Bonds Slip as Expectations Grow for Rate Hike

U.S. government bond prices fell Tuesday, pushing two-year yields to their highest since January, as inflation fears increased expectations the Federal Reserve would raise interest rates this year to control price growth.

Dallas Federal Reserve Bank President Richard Fishersaid the U.S. central bank would not tolerate rising inflation expectations and that he would accept weaker growth if that kept price rises in check.

Fisher was picking up the inflation baton from Fed Chairman Ben Bernanke, who signaled late Monday that the bank would act strongly to resist an acceleration in price growth while playing down the economy's weakness.

The comments signal that the Fed's period of loose monetary policy to mitigate the effects of turmoil in the financial markets was giving way to higher official interest rates to damp price pressures.

"Everyone was aware that there is an inflation problem but we haven't been concerned about it because of the financial turmoil," said Rick Klingman, managing director of Treasury trading at BNP Paribas in New York.

"If Bernanke thinks the risks to the economy in the second half have improved ... then we might be gradually shifting to worrying about inflation and fighting that fight."

Tuesday's sell-off came after short-dated Treasury yields registered their biggest one-day jump in 25 years on Monday due to the inflation concerns.

The losses were mitigated somewhat by weakness in the stock market, but tough inflation talk from Fed officials took its toll on bonds.

"It's really the overwhelmingly hawkish view from Fisher," Tom di Galoma, head of government trading at Jefferies & Co. in New York, said of Tuesday's market.

Adding his voice to the anti-inflation chorus, Boston Federal Reserve President Eric Rosengren said Tuesdaythat rising food and energy costs are still trickling through the economy, complicating the outlook for inflation.

Fed rhetoric has had a profound effect on market sentiment, which now anticipates 75 basis points of U.S. interest rate hikes by the end of this year.

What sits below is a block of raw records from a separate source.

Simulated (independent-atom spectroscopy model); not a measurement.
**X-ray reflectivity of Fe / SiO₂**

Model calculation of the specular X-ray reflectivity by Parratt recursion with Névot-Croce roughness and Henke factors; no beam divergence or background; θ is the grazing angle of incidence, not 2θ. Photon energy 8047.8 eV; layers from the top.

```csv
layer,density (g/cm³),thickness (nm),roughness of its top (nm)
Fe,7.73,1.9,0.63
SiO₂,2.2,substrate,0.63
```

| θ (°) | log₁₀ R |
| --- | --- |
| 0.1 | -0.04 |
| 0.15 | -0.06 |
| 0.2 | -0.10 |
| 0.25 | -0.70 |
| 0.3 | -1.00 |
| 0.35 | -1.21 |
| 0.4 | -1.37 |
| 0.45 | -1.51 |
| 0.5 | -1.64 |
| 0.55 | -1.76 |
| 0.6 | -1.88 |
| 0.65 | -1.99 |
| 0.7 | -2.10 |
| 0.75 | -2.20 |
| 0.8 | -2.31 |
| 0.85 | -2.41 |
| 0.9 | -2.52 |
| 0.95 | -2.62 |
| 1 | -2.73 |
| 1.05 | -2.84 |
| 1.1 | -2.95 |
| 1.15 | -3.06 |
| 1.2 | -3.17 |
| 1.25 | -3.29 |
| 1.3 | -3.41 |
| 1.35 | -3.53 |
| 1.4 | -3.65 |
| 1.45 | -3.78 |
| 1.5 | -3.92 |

This has weighed especially on the front end of the market, where prices fall the most when rate hikes come into play, and narrowed the difference between short- and longer-dated yields.

The spread between 2- and 10-year yields is now at 120 basis points, near its flattest since January.

However, the Fed jawboning appeared to temper market expectations for inflation slightly, based on 10-year inflation-linked bonds issued by the government. The break-even spread narrowed between 10-year nominal bond yields and Treasury Inflation Protected Securities.